Tiny rocket from recycled parts: Japan’s space agency successfully launches smallest rocket to ever carry a satellite into orbit
02/22/2018 // David Williams // Views

Rocket science is not a realm which belongs exclusively to the just the United States and the National Aeronautics and Space Administration (NASA) anymore. Many other countries besides the U.S. have made significant progress with their rockets and space-bound satellites, and the latest one of note is none other than Japan, which recently announced the successful launch of what is now the smallest rocket ever to carry a satellite to orbit.

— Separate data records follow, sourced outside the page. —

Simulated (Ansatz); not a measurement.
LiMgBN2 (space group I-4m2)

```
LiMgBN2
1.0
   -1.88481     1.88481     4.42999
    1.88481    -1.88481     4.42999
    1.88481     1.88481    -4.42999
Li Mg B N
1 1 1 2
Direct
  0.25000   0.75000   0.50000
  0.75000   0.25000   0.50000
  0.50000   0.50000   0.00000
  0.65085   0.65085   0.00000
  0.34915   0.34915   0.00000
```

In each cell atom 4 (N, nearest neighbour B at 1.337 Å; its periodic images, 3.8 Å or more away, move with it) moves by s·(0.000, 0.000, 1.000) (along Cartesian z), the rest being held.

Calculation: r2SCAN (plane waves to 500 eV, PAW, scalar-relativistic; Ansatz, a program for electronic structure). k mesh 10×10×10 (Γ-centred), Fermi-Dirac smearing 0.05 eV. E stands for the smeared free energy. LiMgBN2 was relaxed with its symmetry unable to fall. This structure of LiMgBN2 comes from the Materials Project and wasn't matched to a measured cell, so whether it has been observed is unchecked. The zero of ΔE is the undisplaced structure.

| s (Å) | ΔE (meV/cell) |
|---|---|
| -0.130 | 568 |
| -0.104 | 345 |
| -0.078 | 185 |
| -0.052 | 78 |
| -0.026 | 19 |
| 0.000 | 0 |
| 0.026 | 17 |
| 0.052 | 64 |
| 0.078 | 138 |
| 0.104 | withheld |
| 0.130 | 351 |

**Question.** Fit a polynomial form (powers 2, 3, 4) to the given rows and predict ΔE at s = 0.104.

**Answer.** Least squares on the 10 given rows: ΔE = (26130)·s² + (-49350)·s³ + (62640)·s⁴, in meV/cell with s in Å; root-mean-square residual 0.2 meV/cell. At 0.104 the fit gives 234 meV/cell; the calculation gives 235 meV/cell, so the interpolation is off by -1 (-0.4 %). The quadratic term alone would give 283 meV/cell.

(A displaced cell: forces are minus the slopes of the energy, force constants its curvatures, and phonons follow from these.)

What's even more impressive is that the tiny Japanese rocket was said to be "cobbled together" from nothing but recycled home electronics and smartphone parts, which means that with the right process and certain equipment, it could be possible for anyone to replicate their results. At the very least, it's a sure shot at sending a small satellite into space without having to spend a fortune on the preparation.

According to a report, the Japanese Aerospace Exploration Agency (JAXA) managed to launch the world's smallest experimental rocket last week. Dubbed the SS-520, the rocket was launched at the JAXA Uchinoura Space Center. And with it was an "ultra-small" TRICOM-1R satellite that measured only 13.6 inches. The rocket itself was said to be about the size of a "utility pole" that measures about 10 meters in length and 50 centimeters in diameter.

The successful launch is a welcome change from last year's previous attempt wherein the Japanese space agency tried and failed to launch the very same small rocket. Although they were able to easily fire up the first stage of the rocket, it is said that the second stage stalled and was unable to ignite due to electrical communication issues. Due to the circumstances surrounding the launch, the Japanese were forced to abort the mission.


The report on the successful JAXA rocket launch stated that the CubeSat, which was found to be in "nominal" condition by JAXA, will be used to collect images of the planet Earth's surface with the use of multiple on-board cameras. The fact that they were able to do this means that Japan is now among a growing number of so-called space industry leaders, all of which appear to have embraced tiny space exploration vehicles, owing to their many benefits. Even NASA itself was said to be planning on launching tiny rockets in the not-so-distant future, with help from private space company Rocket Lab.

In particular, Rocket Lab's plans appear to be quite promising. It has plans to launch a tiny rocket called Electron some time later this year, and on it, there will be a total of three payloads. The first one is an imaging satellite while the other two are satellites meant to collect data for tracking ships as well as the weather.

While much larger space companies, with deeper pockets and access to more resources, such as SpaceX and even NASA itself, exist, it's still fortunate that small players and even the smallest space agencies in countries around the world can work on their own space-related initiatives. After all, the availability of small rockets that are capable of carrying small payloads into orbit means a great deal, as the associated costs are quite low and there are few barriers to entry. For companies that find it's too expensive to work with the likes of SpaceX, small rockets may be the perfect ticket to space.